By Hannah Lang and Susan Heavey
WASHINGTON (Reuters) -FTX founder Sam Bankman-Fried denied knowing that deposits were being used to pay its affiliated cryptocurrency trading firm Alameda Research, he told ABC News in an interview that aired on Thursday.
That interview occurred less than a day after Bankman-Fried appeared via video link at the New York Times’ DealBook Summit with Andrew Ross Sorkin, in which he said he “didn’t ever try to commit fraud,” and that he does not personally think he has any criminal liability for the firm’s collapse.
FTX filed for bankruptcy and Bankman-Fried stepped down as chief executive on Nov. 11, after traders pulled $6 billion from the platform in three days and rival exchange Binance abandoned a rescue deal.
The liquidity crunch at FTX came after Bankman-Fried secretly moved $10 billion of FTX customer funds to Alameda Research, Reuters reported, citing two people familiar with the matter.
Asked if he knew whether funds were being funneled to Alameda, FTX’s former chief executive officer told ABC: “I did not know that there is any improper use of customer funds.”
In an interview with New York magazine published on Thursday but conducted on Nov. 17, Bankman-Fried also blamed the massive losses at FTX on mislabeled internal accounts, claiming that Alameda’s effective position in a hard-to-see account “was billions of dollars bigger than it appeared to be.”

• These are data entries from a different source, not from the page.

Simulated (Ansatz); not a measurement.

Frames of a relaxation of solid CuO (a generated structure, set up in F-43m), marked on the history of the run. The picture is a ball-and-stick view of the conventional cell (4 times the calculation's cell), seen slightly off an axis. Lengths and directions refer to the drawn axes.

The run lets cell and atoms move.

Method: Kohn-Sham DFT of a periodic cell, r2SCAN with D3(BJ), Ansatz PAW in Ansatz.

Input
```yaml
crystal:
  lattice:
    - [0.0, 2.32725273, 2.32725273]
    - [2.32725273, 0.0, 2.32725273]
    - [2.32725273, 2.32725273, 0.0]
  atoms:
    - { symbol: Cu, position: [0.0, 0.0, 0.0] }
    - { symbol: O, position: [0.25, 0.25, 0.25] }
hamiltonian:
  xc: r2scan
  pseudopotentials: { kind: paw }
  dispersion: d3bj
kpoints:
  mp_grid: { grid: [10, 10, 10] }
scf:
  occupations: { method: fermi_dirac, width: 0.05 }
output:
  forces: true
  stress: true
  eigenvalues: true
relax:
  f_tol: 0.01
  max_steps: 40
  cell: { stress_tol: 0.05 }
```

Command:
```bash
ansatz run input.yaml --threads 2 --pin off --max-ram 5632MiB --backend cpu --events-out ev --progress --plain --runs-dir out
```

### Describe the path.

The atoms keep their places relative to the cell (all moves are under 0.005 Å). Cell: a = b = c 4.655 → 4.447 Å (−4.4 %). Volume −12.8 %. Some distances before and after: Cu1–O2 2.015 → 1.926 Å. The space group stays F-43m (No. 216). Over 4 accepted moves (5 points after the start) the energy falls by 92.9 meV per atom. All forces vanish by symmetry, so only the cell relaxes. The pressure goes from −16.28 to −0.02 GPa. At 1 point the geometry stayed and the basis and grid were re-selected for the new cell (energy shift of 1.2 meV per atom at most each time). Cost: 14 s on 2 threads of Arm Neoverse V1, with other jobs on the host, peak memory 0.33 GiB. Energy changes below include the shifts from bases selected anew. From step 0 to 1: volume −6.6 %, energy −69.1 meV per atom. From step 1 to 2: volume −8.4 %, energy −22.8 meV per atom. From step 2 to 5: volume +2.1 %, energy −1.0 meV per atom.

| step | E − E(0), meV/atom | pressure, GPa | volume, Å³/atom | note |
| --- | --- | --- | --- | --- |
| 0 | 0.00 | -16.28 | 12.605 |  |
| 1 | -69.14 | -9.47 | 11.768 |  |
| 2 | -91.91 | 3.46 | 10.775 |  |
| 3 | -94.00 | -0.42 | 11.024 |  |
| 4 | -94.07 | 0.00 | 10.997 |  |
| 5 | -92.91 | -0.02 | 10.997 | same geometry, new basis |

Bankman-Fried said Alameda had built up a substantial position on FTX and that as digital asset prices plummeted this year, Alameda became increasingly more leveraged to the point of no return earlier this month.
Four years after founding Alameda, Bankman-Fried stepped down as CEO of the company in October 2021, and ceded the role to Caroline Ellison and Sam Trabucco, who acted as co-CEOs until Trabucco departed the firm in August.
“These problems are problems which I believe happened over the last year or so. And I haven’t been running Alameda during that year. I was not deeply aware of what was going on,” Bankman-Fried told New York Magazine.
In a live Twitter Spaces event on Thursday, Bankman-Fried said he was “pressured very heavily” to include FTX’s U.S. subsidiary in bankruptcy proceedings, despite that, to his knowledge, FTX US was financially solvent.
He claimed he was given poor information by “people I no longer believe were acting in the interest of customers,” but declined to elaborate.